By Guest Columnist, cleveland.com 
This post originally appeared on the op-ed page of the March 6, 2020 Cleveland Plain Dealer.

LOS ANGELES -- Even though I received some of the best reviews of any book about the May 4, 1970, killings at Kent State University, I have been repeatedly prevented from speaking on the campus. Every time my original publisher or I tried to schedule a speaking engagement, it was made clear to me that I was, in the words of a sociology professor, “not welcome” at Kent State.

The reasons are varied and include the fact that I exposed some abominable behavior by some of the tragedy’s best-known characters, including that professor, who was laden with multiple conflicts of interest. Also, as far as the May 4 Task Force is concerned (the student group supposedly in charge of keeping alive the memory of May 4 ), I am much too respectable and middle class. That group, by the way, also blocked other May 4 authors from speaking at Kent, including Philip Caputo, a distinguished Pulitzer-Prize-winning author.

As an exercise in “creative revenge,” I decided that in 2020, during Kent State’s yearlong 50th anniversary commemoration of the shootings, I would donate the updated ebook version of my book, “Four Dead in Ohio,” to any student, faculty member, and alumnus or alumna who is interested. I figured that If the university was going to repeatedly censor me, I would make it impossible for KSU to prevent its students from discovering what I had to say.

I do not expect many students to take me up on the offer because, let us face it, the university still has not provided today’s students with a good reason to even remember May 4. If we were to be brutally honest about it, we would stipulate that May 4 (as it is called in shorthand) has very little to do with anything going on in the world today. The people who want to keep its memory alive are mostly the stuck-in-the-'60s protesters who want to be remembered as heroes of the anti-Vietnam War movement.

For this year’s commemoration, Kent State’s administration has been conned into honoring several not-so-former radicals who either have not been truthful about their own roles in the tragedy, or who still champion violent protest.

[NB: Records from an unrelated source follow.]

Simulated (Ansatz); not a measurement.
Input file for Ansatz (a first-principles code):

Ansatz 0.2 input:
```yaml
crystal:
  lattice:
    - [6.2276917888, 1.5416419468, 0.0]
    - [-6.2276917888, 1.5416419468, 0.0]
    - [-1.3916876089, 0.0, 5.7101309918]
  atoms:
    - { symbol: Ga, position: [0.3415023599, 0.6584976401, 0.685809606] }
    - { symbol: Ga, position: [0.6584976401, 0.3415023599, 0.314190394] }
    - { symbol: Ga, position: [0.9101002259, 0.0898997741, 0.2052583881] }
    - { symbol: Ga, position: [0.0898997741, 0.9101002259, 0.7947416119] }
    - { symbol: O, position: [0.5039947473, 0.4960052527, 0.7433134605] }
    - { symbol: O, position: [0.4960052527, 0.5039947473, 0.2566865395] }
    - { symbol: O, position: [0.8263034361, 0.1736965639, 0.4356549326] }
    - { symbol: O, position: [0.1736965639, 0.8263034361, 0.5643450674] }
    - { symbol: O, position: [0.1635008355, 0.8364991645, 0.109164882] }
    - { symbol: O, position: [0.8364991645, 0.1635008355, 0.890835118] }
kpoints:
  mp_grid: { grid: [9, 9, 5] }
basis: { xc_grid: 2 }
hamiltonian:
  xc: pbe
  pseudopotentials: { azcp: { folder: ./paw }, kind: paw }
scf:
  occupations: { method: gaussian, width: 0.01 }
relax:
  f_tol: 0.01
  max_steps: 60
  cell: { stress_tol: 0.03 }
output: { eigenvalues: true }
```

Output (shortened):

I have been particularly disturbed by the claims of two of Kent State’s “honorees,” wounded student Alan Canfora and his sister Chic, that they represent the views of the parents of the four students killed. As someone who actually worked with those parents in an attempt to get some semblance of justice, I can tell you they were, more often than not, not on the same page, particularly when the parents sought a federal grand jury investigation.

Kent’s “honorees” actually opposed a full investigation because they feared that they would be criminally prosecuted themselves instead of the Ohio National Guardsmen. In fact, another “honoree,” wounded survivor Thomas Grace, whose book “Kent State” is essentially a “love letter” to the defunct Students for a Democratic Society, disparaged the parents’ struggle for justice, telling fellow student Paul Keane that “the only way to get justice is to pick up a gun.”

The parents of those killed May 4 would never have approved of this behavior, nor wanted their “search for the truth” and “the struggle for justice” obliterated from KSU’s official history. Unfortunately, that is what Grace and his friends primarily accomplished when they served as consultants for Kent’s May 4 Visitors Center.

The reason May 4 deserves to be remembered is not because it single-handedly ended the war in Vietnam (although it obviously played some part), but because it quietly morphed into one of the greatest injustices in modern American history. The country may have grown weary of the war, but it had also lost its patience with the protesters who, in the name of peace, committed violence. In fact, the unpopularity of the victims was exactly why it was so easy to cover up the real story of the May 4 shootings.

Perhaps if Kent State had a law school instead of a sociology department, someone there might have recognized what transpired right in front of their eyes. If nothing else, I hope the donation of my book will help point Kent State’s scholars in the direction of the debate around these questions: Why did the Guardsmen fire? Why was no one held accountable in the courts?

And perhaps it might help students better understand why I and others who examined the hard, cold physical evidence concluded that murder may have been committed at Kent State.
​

William A. Gordon is a 1973 Kent State University graduate and the author of “Four Dead in Ohio” and three other books.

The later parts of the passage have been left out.